Climbing bike build

durhamhale
durhamhale Posts: 2
edited November 2013 in Road buying advice
I'm looking to undertake my first self-build and my main aim is to get the best climbing bike I can afford. I've got a budget of around £3000 for the frameset, groupset and wheelset. I've got abit more to spend on the bars, stem, saddle, etc but I want to get the main bits sorted first.

I'd really appriciate any help with either finding the best value/lightest parts and any pointers on where is the best place to save weight, such as is it best to get the best frame I can with a cheaper groupset or wheels as they are easier to upgrade later?

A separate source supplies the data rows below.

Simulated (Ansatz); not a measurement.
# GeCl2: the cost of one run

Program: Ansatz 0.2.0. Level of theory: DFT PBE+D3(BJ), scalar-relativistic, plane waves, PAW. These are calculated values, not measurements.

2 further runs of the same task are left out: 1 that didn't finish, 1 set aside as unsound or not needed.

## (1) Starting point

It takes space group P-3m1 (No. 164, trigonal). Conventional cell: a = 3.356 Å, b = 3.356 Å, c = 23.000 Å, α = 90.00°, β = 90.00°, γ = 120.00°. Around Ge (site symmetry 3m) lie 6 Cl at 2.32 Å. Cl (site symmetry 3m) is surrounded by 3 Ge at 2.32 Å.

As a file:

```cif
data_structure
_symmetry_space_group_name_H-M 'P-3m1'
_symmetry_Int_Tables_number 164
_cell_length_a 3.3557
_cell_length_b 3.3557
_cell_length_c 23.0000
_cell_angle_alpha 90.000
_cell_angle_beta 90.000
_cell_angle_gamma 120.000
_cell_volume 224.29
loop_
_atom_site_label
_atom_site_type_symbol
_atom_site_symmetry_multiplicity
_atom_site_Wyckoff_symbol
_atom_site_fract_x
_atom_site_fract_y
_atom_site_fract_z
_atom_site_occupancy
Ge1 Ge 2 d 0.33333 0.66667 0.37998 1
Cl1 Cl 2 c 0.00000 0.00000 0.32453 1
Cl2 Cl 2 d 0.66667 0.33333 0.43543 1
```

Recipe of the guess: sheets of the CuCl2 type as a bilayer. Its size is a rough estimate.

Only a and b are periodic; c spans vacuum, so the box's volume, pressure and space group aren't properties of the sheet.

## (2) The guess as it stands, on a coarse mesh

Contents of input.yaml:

So far I'm looking along the lines of the following framsets (any more would be appreciated):
Argon 18 Gallium Pro (2013 or 2012)
Boardman Elite SLR 9.8 (2013)
Canyon CF SLX (2013)
Cervelo R3 (2013)

I've seen a S-works Tarmac SL4 2012 for a decent price (more than the ones mentioned above but I could possibly use my current wheels for a while) but I can't find a weight for it anywhere - anyone got any ideas?

Groupset: I'm learning towards SRAM Force or possibly Red as they seem to have the best value to weight ratio. Campag Chorus seems another option but I've got no experience of any Campag groupsets.

Wheelset wise, I'm probably going to stick to clinchers for now due to their practicality. The lightest/best value set I found so far are the Soul S2.0. Has anyone got any experience with them? I already own a set of Cole Rollen Elite at 1570 grams (http://www.colewheels.com/pages/product ... php?ids=10) which I could potentially use until I could afford something better.

Thanks for any advice or input!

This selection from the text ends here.